Newly released transcripts from Northwest Airlines flight 188 -- the plane that went silent for a frightening hour on Oct. 21 -- show worried controllers trying repeatedly to reach the crew, and the pilots, realizing they had overshot their destination, sheepishly calling in for landing instructions.
"Ah, roger, ah, we got, ah, distracted and we've overflown, ah, Minneapolis. We are overhead Eau Claire and would like to make a one-eighty and do arrival from Eau Claire," says the pilot.
Northwest 188 was on a routine flight from San Diego to Minneapolis-St. Paul. The pilots later admitted to investigators that they had opened their personal laptops to figure out a new scheduling system. They overshot their destination by 150 miles.

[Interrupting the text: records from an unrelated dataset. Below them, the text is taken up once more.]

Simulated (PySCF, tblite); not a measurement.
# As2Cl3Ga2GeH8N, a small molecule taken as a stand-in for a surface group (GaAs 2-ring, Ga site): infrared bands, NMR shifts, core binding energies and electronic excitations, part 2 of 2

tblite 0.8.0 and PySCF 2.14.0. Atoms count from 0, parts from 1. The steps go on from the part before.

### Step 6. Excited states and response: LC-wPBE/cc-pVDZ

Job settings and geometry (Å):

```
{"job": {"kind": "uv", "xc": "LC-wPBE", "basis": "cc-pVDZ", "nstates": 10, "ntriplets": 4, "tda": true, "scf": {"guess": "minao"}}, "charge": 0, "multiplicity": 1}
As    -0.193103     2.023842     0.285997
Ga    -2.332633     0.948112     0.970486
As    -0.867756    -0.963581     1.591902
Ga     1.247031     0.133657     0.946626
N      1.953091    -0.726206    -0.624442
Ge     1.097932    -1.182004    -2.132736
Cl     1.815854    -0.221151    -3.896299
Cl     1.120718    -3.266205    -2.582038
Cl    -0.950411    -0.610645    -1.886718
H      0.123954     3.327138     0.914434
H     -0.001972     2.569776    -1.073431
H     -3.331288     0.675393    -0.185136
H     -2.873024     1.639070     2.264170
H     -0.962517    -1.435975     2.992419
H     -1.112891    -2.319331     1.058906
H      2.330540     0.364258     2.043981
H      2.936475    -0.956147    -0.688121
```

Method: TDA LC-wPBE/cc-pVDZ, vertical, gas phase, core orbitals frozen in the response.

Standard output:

"Northwest 188, if you hear Minneapolis center, ident," calls an air traffic controller -- one of numerous unanswered calls made to the plane on the transcripts, just released by the Federal Aviation Administration.
"I don't know ya can't reach him at all, that's crazy," says another controller at one point.
On the transcripts, controllers call other Northwest planes, trying to see if they can get the attention of the pilots.
"Northwest 196, ah, do you have a second to contact your company Northwest 188?"
"Denver tried going through a flight" says a Minneapolis controller, "and then my supe [supervisor] went through the company and he's still Nordo."
"Nordo" is shorthand for "no radio." The pilots of flight 188 did not reply to repeated voice calls or text messages.
Concern on the ground steadily grew. Federal counterterrorism agencies treated the stray jetliner as a serious threat, thinking it possible the plane had been hijacked. Fighter jets were placed on alert, though they never took off.
Meanwhile, high over Wisconsin, neither pilot was aware of the airplane's position until a flight attendant, Barbara Logan, called about five minutes before they were scheduled to land and asked about their estimated time of arrival. It was only then that the captain realized they had passed the airport.
"I just called them and said when are we landing, and that was it," Logan told ABC News in the aftermath.
Finally, the pilots of flight 188 placed the anxious call to the control center for the Minneapolis region.
According to the transcripts, a controller in Minneapolis gives the crew permission to turn, "and, um, we'll see if we can't get you in."
A moment later: "You can stay right here on this frequency," says the controller, "and I have to verify that the cockpit is secure."
"It is secure," replies the pilot. "We got distracted, we were, ah ... [unintelligible] never heard a call we were just [unintelligible]."
"Do you have enough fuel to hold or do you need to, ah, get into Minneapolis?" asks the controller.
"We're good on fuel," answers the crew. "We could hold. We'd just as soon go right in if we could."
The ground asks twice for more information on what happened. "Northwest 188, is there any way you can elaborate on the distraction?"
"Ah, we're just dealing with some company issues here," answers the pilot, "and that's all, that's all I can tell you right now at this time."
In separate interviews with the NTSB after the incident, Capt. Timothy B. Cheney and First Officer Richard I. Cole told investigators they were in a "concentrated period of discussion" over a new monthly crew flight scheduling system in place as a result of the merger of Delta and Northwest. Both accessed and used his personal laptop computer while they discussed the airline crew flight scheduling procedure. Cole, who was more familiar with the procedure, was providing instruction to Cheney, the NTSB said.
Flight 188 had 144 passengers, two pilots and three flight attendants on board. It landed safely about an hour after its originally scheduled time. Both pilots have since had their flying licenses revoked.